BD:   Do you sing any other Wagner roles beside Fricka and Waltraute?

Curry:   Brangäne.

BD:   Tell me about her.  She seems like a lovely woman.

Curry:   She’s a nice person.  She’s a servant and a companion.  She doesn’t think for herself too much, except the time she puts in the love potion instead of the death potion, and then look what happens!  [Both laugh]  She’s extremely fond of Isolde.  Felix Popper was at the New York City Opera when I went there.  He was in control over the rehearsal department, and I used to do a lot of coaching with him.  

Felix Popper, a conductor who was for many years the music administrator at the New York City Opera, died on Sunday at his home in Manhattan. He was 92.

Mr. Popper was born in Vienna in 1908 and earned a doctorate in law and political science from the University of Vienna while also studying music at the Vienna State Academy of Music and privately with the conductor Hugo Reichenberger. He immigrated to the United States in 1940, and was decorated for his service in the United States Army in Europe during World War II.  [He was a master sergeant United States Army, 1942-1945, European Theatre of Operations.]

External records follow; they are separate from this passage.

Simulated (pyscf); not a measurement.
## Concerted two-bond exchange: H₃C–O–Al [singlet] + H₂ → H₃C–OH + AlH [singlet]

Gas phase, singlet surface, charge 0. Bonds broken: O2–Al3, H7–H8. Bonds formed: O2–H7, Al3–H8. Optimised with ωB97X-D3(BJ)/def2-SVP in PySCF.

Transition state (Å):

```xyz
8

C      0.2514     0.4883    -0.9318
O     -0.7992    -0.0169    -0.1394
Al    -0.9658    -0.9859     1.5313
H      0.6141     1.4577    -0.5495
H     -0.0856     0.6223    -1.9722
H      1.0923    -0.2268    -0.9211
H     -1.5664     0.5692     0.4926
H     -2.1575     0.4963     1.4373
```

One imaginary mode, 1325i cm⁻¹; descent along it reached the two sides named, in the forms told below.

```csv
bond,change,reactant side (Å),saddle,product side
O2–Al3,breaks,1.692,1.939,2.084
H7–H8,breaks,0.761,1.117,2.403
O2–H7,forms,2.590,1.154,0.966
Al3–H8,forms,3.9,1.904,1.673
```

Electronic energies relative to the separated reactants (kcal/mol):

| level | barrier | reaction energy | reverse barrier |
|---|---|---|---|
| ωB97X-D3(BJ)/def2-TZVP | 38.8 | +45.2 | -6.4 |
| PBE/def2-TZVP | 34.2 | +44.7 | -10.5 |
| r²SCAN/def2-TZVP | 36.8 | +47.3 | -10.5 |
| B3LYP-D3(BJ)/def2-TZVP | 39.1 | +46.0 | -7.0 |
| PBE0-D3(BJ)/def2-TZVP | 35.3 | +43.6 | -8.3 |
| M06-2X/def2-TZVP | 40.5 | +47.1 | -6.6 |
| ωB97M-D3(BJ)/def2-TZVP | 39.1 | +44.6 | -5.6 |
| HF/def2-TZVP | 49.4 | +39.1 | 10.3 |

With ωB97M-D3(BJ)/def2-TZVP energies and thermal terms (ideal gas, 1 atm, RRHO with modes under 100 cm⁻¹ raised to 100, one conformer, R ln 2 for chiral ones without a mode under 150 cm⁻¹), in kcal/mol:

He joined the New York City Opera in 1949 as an assistant conductor and vocal coach. When he was appointed music administrator in 1958, he joined Julius Rudel, the company's general director, and John S. White, its managing director, in a triumvirate that guided the company through an important period in which it established itself firmly as a house giving important opportunities to American singers. The company credited him with discovering several important Americans, including Johanna Meier, Tatiana Troyanos, Gianna Rolandi, Faith Esham and Jane Shaulis.

Mr. Popper retired in 1980 but continued to work at the City Opera as a consultant and vocal coach.

He was also the general director of the City Center Gilbert and Sullivan Company and taught at the Henry Street Settlement Music School and the Mannes College of Music in New York City. He was the director of the opera department at the Aspen Music Festival for many years.  [He was also assistant conductor of the NBC-television Opera, New York City, 1953-1957, and was at the Curtis Institute, Philadelphia, and Academy Vocal Arts, Philadelphia.]

He is survived by his wife, Doris; a son, Richard, of Dallas; and a sister, Steffi Schuler of New York.

[Born: December 12, 1908, Vienna, Austria; Died: December 17, 2000, New York, NY]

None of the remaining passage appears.